And 10 partridges and a plum tree!
September in the Highlands is an interesting place to be. The leaves are starting to lose that vibrant green and you can occasionally be startled by a pheasant (yeah, I did write that) sitting on a stone wall along the road. I'm never really sure how to process any of it. Hell, I'm only just getting comfortable with pulling off to the side to let an oncoming car pass me on a ONE LANE road.
I'm a city girl, for land's sakes. I grew up in Miami when the 1980s witnessed 3 different city-wide race riots. I'm more comfortable with drivebys and hookers on crack cocaine trying to score a trick than I am in the quiet, cool landscapes of cattle and sheep. Thank God, I live in Perth. It's still not the hustle and bustle of Glasgow or Edinburgh but at least, it's a town.
When visiting Andy's folks, I often feel like I'm Joel Fleishman from the show "Northern Exposure"--struggling to make it through the tedium and bizarre world of country-living. Last weekend I felt I was coming apart listening to the stories of runaway cattle and Mc-whatshisname "down in the glen" and his sheep. And can't forget how we have to hear about every little happenings of every single son or daughter in the valley.
But the worse conversations are often about music. Damn it, if one more country bumpkin looks at me like I'm crazy cause I don't like the sounds of bagpipes or Scottish country music, I'm going on a killing spree!
I swear it!
Why do they have to look at me with such confusion and pity?? Do they know anything about any of the music I listen to? HELL NO! Do they know about salsa, Afro-pop, Kompa, Cumbia, or Reggaeton, or even hip-hop? The whole world listens to hip-hop! I have more in common musically, with some little Japanese X-Box-obsessed brats than these mountain folk who prefer the sounds of a cat being strangled (loudly) in a cloth bag! (Incidentally, I borrow that definition of bagpipe music from my girl, S. in DC. Nothing more can torture her than the screeching sounds of the bagpipe).

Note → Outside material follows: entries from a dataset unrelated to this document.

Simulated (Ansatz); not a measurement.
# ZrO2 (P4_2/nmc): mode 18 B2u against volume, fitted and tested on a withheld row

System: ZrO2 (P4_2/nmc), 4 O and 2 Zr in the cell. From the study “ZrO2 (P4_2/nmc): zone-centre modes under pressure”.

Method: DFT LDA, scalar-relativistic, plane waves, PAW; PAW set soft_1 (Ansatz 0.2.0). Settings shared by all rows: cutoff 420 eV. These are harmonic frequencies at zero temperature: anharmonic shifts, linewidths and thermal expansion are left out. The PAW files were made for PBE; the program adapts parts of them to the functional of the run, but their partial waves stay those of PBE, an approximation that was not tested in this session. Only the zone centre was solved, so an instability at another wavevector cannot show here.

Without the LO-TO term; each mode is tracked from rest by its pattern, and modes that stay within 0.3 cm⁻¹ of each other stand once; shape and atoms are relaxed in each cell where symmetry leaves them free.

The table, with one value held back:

But when it comes to food, I can deal with these folks. Andy and I found ourselves walking down the road (yes, THE road, not A road) Saturday afternoon when Bert (Andy's father) came zooming up in his truck to offer us a lift. I opened the passenger door and received a mild shock: at the floor were several dead birds. "Oh, sorry! Those are just partridges from today's shoot. Just put them in the back."
Partridges?
Partridges.
Dead partridges: head, tail, feathers and all.
My only reference to such fowls are at Christmas time when one sits in a pear tree.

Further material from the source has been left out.